Sergey Tsimfer
Data Analysis Center
9 min readMar 2, 2021

--

For several years, Oil & Gas industry, just like many others, is trying its hardest to implement machine learning into its workflows. If done right, deep learning can enhance accuracy and simultaneously speed up the entire pipeline of oil production, from the very early stages of exploration to drilling.

But, needless to say, researchers must carefully inspect hundreds of architectures and training approaches before the deployment of neural networks into the daily work of seismic specialists. This calls for quick model prototyping, which in turn needs the ability to rapidly generate data.

Unfortunately, core formats for storing volumetric seismic information were not built with speed in mind: the most common, SEG-Y, was developed almost 30 years ago and its design had totally different concerns, like memory footprint and ease of sequential processing. Furthermore, labels of various types (horizons, faults, facies, etc) can come from several software packages, each of which stores them in a completely different way: point cloud, regular grid, interpolation nodes, etc.

Working with all of these data types, and, more importantly, making it quick, requires a lot of code with a well-thought structure. This is exactly what seismiQB is: an open-sourced Python framework, capable of interacting with a good deal of seismic data storages by highly optimized load procedures. It also gives an interface for making and deploying machine learning models by relying on our other library BatchFlow: you can learn more about its features in a separate publication.

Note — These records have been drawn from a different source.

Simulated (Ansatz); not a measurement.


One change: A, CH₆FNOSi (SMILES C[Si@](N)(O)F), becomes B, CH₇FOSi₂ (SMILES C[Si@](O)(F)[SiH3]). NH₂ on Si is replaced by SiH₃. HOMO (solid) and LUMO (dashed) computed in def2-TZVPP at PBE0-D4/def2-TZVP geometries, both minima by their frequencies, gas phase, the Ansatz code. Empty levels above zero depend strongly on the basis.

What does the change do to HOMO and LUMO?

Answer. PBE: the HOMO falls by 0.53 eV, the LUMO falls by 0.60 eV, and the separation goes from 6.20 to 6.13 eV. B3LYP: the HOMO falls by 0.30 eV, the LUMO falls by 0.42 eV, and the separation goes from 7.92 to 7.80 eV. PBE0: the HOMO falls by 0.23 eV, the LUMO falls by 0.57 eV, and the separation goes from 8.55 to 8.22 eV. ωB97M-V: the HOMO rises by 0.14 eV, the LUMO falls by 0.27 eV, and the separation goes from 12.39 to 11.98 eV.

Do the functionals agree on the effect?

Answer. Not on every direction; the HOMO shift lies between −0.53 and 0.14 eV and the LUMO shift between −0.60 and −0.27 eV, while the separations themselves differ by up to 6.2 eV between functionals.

In this article, we will go through all the steps, that must be implemented to train and deploy ML in a typical geology workflow:

  • loading data from seismic cubes
  • creating targets (i.e. segmentation masks) from multiple types of labels
  • evaluating the quality of labels
  • configuring and training neural networks
  • assembling individual patches with predictions

For each of those stages, we provide a short explanation, a code snippet, and a quick peek into the inner workings of our library together with the motivation behind design choices.

Check out the Seismic Horizon Detection with Neural Networks article: it contains a brief introduction into the field exploration pipeline, as well as an example of model implementation into one of the world’s largest petroleum company.

Let’s dive right in!

Load seismic data

Seismic cubes are usually stored in a SEG-Y format: it contains individual traces together with the detailed meta-information. During preprocessing steps, both data values and meta-information change; by the time cube reaches the interpretation stage, we can think of it as of enormous 3D array of traces. Nonetheless, under the hood, it is still stored as individual traces: that don’t comply with the necessity of fast loads of slides or subvolumes.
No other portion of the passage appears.